Dutch Recycling Chain Droppie Expands to 70 Shops
A recycling business that pays people for their sorted trash just raised €4.2 million to grow from 13 stores to 70 across the Netherlands. Droppie is turning everyday waste into cash for residents while keeping recyclables out of landfills.
Imagine getting paid every time you take out the trash. That's exactly what's happening in Dutch cities, where a two-year-old recycling chain called Droppie just secured millions to expand across the country.
Droppie raised €4.2 million from climate and social impact investors to grow from 13 stores to 70 locations. The company pays residents 10 to 20 cents per kilo for sorted household waste, from old clothes and phones to plastic packaging and used cooking oil.
Since launching in 2023, the chain has attracted more than 72,000 users in Amsterdam, The Hague, Rotterdam, and Utrecht. Now it plans to open in other major cities where overflowing bins often leave recyclables dumped on sidewalks or headed to incinerators.
The secret sauce is a smart machine Droppie calls the DropBot. It uses image recognition to check the quality of what people bring in, ensuring waste streams stay clean and valuable.
The results speak for themselves. Around 72% of the internet routers collected get reused instead of trashed. Used frying fat becomes sustainable aviation fuel. Even deposit bottles get a second life through partnership machines that accept up to 200 at once.

The Ripple Effect
Droppie's timing couldn't be better. The Netherlands has struggled for years to meet its recycling goals, with the official deposit-return system falling short of its 90% collection target annually.
In 2024 alone, nearly a quarter of deposit bottles weren't returned, leaving Dutch consumers €139 million poorer. Traditional recycling infrastructure simply isn't keeping up with the volume of waste in dense urban areas.
Co-founder Stef Traa built Droppie around a simple insight: people recycle more when it's convenient and rewarding. The stores double as parcel pickup points for Vinted and DHL, creating another reason to stop by regularly.

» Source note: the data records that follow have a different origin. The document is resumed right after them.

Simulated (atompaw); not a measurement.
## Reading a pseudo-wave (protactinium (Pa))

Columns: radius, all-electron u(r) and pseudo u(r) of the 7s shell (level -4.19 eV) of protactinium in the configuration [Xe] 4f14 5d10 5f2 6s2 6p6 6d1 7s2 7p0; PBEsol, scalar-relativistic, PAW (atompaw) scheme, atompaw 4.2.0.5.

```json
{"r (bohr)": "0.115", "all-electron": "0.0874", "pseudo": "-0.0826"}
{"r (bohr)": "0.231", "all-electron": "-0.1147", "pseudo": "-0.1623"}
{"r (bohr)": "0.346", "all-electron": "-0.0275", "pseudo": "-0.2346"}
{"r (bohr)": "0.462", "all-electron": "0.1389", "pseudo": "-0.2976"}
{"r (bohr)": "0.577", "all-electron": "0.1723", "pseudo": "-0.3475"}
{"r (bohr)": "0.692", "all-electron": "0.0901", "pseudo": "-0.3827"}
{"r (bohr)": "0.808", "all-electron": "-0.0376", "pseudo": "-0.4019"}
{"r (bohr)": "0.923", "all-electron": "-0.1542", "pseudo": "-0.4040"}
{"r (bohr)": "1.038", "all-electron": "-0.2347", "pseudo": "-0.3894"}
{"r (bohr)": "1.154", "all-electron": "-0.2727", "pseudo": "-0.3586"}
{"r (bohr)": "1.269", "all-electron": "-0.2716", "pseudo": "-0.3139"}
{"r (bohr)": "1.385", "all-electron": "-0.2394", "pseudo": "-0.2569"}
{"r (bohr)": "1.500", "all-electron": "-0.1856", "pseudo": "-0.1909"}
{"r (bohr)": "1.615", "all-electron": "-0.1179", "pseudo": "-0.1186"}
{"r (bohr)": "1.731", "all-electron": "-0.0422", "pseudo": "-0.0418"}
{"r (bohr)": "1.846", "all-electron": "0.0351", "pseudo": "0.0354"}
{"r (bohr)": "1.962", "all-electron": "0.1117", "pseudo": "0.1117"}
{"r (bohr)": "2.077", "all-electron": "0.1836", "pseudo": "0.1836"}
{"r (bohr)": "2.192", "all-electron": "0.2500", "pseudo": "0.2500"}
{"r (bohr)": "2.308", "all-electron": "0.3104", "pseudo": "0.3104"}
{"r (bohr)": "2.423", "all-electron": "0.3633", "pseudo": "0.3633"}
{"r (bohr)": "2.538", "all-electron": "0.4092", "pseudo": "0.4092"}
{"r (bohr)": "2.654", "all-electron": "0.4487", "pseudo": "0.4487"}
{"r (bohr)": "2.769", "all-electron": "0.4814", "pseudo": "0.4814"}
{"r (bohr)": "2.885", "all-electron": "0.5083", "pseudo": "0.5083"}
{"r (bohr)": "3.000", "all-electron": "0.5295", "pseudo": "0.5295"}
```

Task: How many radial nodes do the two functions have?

Amsterdam's climate and energy fund backed the expansion, along with Rotterdam and Amsterdam social impact investors. They're betting that paying people directly for quality recycling can solve what top-down mandates haven't.
The model proves that environmental solutions don't require sacrifice. Making recycling convenient and profitable turns a chore into an opportunity, one plastic bottle at a time.